Activism

George Floyd killing highlights issue of US police training in Israel

George Floyd’s killing by Minneapolis police on May 25 has prompted some to liken American policing methods to Israeli occupation policing, and to point out that many US police officers have gotten training from Israeli officials under the sponsorship of Israel lobby organizations.

For instance, the Morning Star published an article saying that the Minneapolis police force once received training from Israelis. The training was eight years ago and there is no evidence that the officers who killed Floyd got the training.

At least 100 Minnesota police officers attended a 2012 conference hosted by the Israeli consulate in Chicago, the second time such an event had been held.

There they learned the violent techniques used by Israeli forces as they terrorise the occupied Palestinian territories under the guise of security operations.

The so-called counterterrorism training conference in Minneapolis was jointly hosted by the FBI.

The issue has long been a focus in the Palestinian solidarity community. Thirty Georgia human rights and racial justice organizations last December came out in opposition of a program sponsored by fervent Israel supporters in which state law enforcement agencies send officers to Israel for training. Durham, NC, banned such exchanges two years ago.
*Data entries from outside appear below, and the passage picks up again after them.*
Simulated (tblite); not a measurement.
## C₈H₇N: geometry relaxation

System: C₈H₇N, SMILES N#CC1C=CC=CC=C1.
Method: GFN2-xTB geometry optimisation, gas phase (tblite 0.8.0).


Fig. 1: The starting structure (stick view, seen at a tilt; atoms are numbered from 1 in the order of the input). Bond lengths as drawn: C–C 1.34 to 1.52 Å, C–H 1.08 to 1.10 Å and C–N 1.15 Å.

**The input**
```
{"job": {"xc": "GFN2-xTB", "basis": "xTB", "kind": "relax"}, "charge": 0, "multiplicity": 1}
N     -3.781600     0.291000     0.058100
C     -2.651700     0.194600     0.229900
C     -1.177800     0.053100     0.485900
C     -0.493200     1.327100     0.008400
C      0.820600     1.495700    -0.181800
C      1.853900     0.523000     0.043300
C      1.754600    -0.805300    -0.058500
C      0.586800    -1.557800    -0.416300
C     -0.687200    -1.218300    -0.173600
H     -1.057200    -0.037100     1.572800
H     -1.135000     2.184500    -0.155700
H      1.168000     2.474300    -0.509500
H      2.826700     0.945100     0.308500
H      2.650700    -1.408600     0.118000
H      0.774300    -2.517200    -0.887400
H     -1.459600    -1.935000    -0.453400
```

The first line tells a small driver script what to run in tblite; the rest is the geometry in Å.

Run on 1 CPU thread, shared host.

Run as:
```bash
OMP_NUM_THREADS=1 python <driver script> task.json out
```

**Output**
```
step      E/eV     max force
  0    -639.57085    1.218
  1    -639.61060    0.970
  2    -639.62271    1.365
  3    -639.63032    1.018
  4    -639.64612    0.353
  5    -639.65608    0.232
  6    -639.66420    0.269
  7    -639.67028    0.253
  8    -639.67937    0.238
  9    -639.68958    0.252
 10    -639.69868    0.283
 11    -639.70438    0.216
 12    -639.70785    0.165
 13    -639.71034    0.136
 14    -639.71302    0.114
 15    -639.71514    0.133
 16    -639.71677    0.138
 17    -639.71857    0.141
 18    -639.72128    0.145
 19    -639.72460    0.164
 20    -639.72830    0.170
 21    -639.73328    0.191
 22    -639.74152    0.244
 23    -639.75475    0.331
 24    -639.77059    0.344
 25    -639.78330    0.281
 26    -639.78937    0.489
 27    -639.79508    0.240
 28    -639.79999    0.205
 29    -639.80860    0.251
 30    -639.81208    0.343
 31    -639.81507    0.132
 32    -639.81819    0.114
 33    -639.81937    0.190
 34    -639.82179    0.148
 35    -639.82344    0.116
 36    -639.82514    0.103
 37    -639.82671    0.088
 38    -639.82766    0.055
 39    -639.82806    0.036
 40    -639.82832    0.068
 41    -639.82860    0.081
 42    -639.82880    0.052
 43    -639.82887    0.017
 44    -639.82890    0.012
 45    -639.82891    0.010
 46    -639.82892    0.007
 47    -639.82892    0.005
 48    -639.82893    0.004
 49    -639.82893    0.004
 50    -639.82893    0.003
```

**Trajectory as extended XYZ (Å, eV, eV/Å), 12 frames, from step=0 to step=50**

Jewish Voice for Peace has for several years conducted a “Deadly Exchange” campaign that decries the trainings. As JVP’s Pittsburgh chapter wrote after learning that the police chief there went to Israel for training in 2018:

Exchanges between US police and the Israeli army promote a brutal military occupation as a positive model for community policing. Under the banner of “counter-terrorism” training, Israel is presenting lessons learned from 50 years of illegal military occupation over a Palestinian population deprived of human and civil rights…

Racial profiling, violent suppression of protest, massive surveillance, militarization of school security and the ongoing displacement of people from their homes are not lessons US law enforcement or US mayors should be bringing home.

Thousands of American law enforcement officers have gotten Israeli training, the Intercept reported in 2017. Alice Speri wrote that several pro-Israel organizations have sponsored the programs.

Thousands of American law enforcement officers frequently travel for training to one of the few countries where policing and militarism are even more deeply intertwined than they are here: Israel.

In the aftermath of 9/11, Israel seized on its decades-long experience as an occupying force to brand itself as a world leader in counterterrorism. U.S. law enforcement agencies took the Jewish state up on its expertise by participating in exchange programs sponsored by an array of pro-Israel groups, like the American Israel Public Affairs Committee, the Jewish Institute for National Security Affairs, and the Anti-Defamation League. Over the past decade and a half, scores of top federal, state, and local police officers from dozens of departments from across the U.S. have gone to Israel to learn about its terrorism-focused policing.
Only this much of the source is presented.